Investment and Financial Markets

Do Credit Unions Have Lower Interest Rates?

Uncover whether credit unions truly offer lower interest rates than banks. Explore the factors that influence these rates and how they compare.

For individuals seeking financial services, a common question arises regarding whether credit unions consistently offer more favorable interest rates compared to traditional banks. This inquiry stems from the distinct operational models of these institutions, which can indeed influence the rates provided on both loans and deposit accounts. Understanding these differences can help consumers make informed decisions about where to manage their finances.

Comparing Interest Rates

Credit unions offer lower rates on loans and higher rates on savings across a range of financial products.

For instance, in the fourth quarter of 2023, the national average interest rate for a 36-month used car loan at a credit union was approximately 6.33%, while banks averaged 7.17%. More recently, in June 2025, the average 60-month new car loan rate from credit unions was 5.75%, significantly lower than the 7.49% average from banks.

Mortgage rates at credit unions are competitive. In the fourth quarter of 2024, the average rate on a 30-year fixed-rate mortgage from credit unions was 6.73%, slightly below the 6.84% offered by traditional banks. They also provide lower rates for 15-year fixed and 5/1 adjustable-rate mortgages.

Beyond auto and mortgage loans, credit unions offer lower interest rates on personal loans and credit cards. Credit card APRs can be 2-4% lower. Federal law places a usury ceiling on credit union loan rates, usually around 15%.

On the deposit side, credit unions offer higher interest rates on savings accounts and certificates of deposit (CDs). For CDs, credit unions provide better returns. In the fourth quarter of 2023, the average 12-month CD rate was 3.20% at credit unions versus 2.23% at banks. In the fourth quarter of 2024, 1-year CDs averaged 3.11% at credit unions compared to 2.36% at banks.

Understanding the Difference

The fundamental distinction between credit unions and traditional banks lies in their operational structure and ownership. Credit unions function as not-for-profit financial cooperatives, meaning they are owned and controlled by their members. This cooperative model contrasts with banks, which are for-profit entities owned by shareholders.
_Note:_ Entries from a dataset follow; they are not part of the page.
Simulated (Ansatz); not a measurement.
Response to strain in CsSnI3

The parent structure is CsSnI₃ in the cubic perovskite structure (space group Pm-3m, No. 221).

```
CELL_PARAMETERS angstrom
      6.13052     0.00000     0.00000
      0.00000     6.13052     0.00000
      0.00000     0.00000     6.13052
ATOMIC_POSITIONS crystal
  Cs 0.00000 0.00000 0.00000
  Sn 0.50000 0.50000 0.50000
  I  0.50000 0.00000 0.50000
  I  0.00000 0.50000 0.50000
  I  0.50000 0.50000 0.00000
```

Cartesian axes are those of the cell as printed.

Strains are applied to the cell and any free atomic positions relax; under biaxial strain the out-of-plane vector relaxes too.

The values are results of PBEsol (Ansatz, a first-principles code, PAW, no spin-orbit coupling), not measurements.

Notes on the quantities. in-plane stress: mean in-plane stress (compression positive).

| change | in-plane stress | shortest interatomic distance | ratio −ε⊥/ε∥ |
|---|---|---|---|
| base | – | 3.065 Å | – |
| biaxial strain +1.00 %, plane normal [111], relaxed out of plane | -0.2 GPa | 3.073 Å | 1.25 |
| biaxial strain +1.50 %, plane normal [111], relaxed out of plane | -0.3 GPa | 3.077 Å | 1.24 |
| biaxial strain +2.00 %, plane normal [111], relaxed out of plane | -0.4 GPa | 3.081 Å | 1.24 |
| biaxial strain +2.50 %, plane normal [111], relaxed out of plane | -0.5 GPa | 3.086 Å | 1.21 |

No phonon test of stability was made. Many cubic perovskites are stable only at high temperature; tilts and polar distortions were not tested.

This difference in structure directly influences how each institution sets its interest rates. Credit unions do not aim to generate profits for external shareholders. Any surplus earnings are reinvested back into the institution or returned to members, resulting in lower interest rates on loans, higher interest rates on deposit accounts, and reduced fees. Credit unions are also exempt from federal income tax, allowing them to pass on savings to members through competitive rates and services.

Membership and Accessibility

Becoming a member is a prerequisite for accessing services at a credit union, unlike traditional banks that are open to any customer. Membership eligibility is based on a “common bond” criterion. This common bond can include factors such as living, working, worshipping, or attending school within a specific geographic area, like a county or state.

Alternatively, eligibility might be tied to employment or affiliation with a specific employer, industry, or association. Many credit unions also extend membership eligibility to immediate family members of existing members.

Some credit unions have “open membership” policies, allowing individuals to join by meeting a minimal condition, such as making a small initial deposit (as low as $5) or joining an affiliated organization. To join, individuals need to provide identification, proof of eligibility, and their Social Security number. Applications are available online or in person.